The number of drivers who leave the scene of a fatal accident in Texas is higher than many people believe. In September, a driver sped off from a wreck scene after leaving a pedestrian dead in Austin.
A report in the American-Statesman noted Richard Stacy Stader, a 37-year-old pedestrian, was killed in a hit and run crash last September near Wells Branch.
A preliminary police investigation noted the pedestrian was crossing north in the 1500 block of Wells Branch Parkway against a traffic signal at about 9:40 p.m.
Austin hit-and-run accidents are reported
Police said he was struck by a blue 2010 blue Honda Accord traveling west on Wells Branch close to the Interstate 35 southbound service road. According to police reports, the Honda drove off. Stader was pronounced dead at the scene.

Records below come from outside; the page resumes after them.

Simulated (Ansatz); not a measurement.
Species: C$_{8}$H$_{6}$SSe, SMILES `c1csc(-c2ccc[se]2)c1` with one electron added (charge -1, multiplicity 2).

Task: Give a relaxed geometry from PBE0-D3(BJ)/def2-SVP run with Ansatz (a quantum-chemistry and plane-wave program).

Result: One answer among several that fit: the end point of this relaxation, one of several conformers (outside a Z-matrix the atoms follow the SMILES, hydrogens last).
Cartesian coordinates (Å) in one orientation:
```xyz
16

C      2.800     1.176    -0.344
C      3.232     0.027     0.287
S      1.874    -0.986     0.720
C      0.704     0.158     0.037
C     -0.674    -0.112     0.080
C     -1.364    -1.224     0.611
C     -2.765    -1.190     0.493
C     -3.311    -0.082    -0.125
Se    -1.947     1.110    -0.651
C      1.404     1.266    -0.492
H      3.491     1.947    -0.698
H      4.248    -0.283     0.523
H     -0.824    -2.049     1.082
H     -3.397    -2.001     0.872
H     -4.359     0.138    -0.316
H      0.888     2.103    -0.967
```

Initial reports said police recovered the vehicle but were still seeking the driver. Stader’s death was the 35th traffic fatality of the year in Austin by the end of September.
Leaving the scene of an accident can be treated very seriously in Texas, in particular when a death or a serious injury ensues.
The offense of hit and run is also known as leaving the scene of an accident. It’s a very serious offense if a vehicle crash involves injury, death or even property damage.
The offense is classified as a misdemeanor or a felony, depending on the degree of damage or injury.
Under Texas Transportation Code § 550.021, failing to remain at an accident scene when a death or a serious injury has been caused is punishable by two to 10 years in prison and a fine of up to $10,000.
If you drive away from an accident scene with an injury, you can spend five years in prison and receive a fine of up to $5,000.
If you leave the scene of an accident with property damage, you can be charged with a Class B misdemeanor if the property damage is worth more than $200. You can serve up to 180 days in jail and be fined up to $2,000.
Even leaving the scene of an accident with only property damage can land you in serious trouble with the law.
You can be charged with a Class B misdemeanor if property damage exceeds $200. You can serve up to 180 days in jail and be fined up to $2,000.
An accident involving damage less than $200 can result in you being charged with a Class C misdemeanor punishable by a fine of up to $500.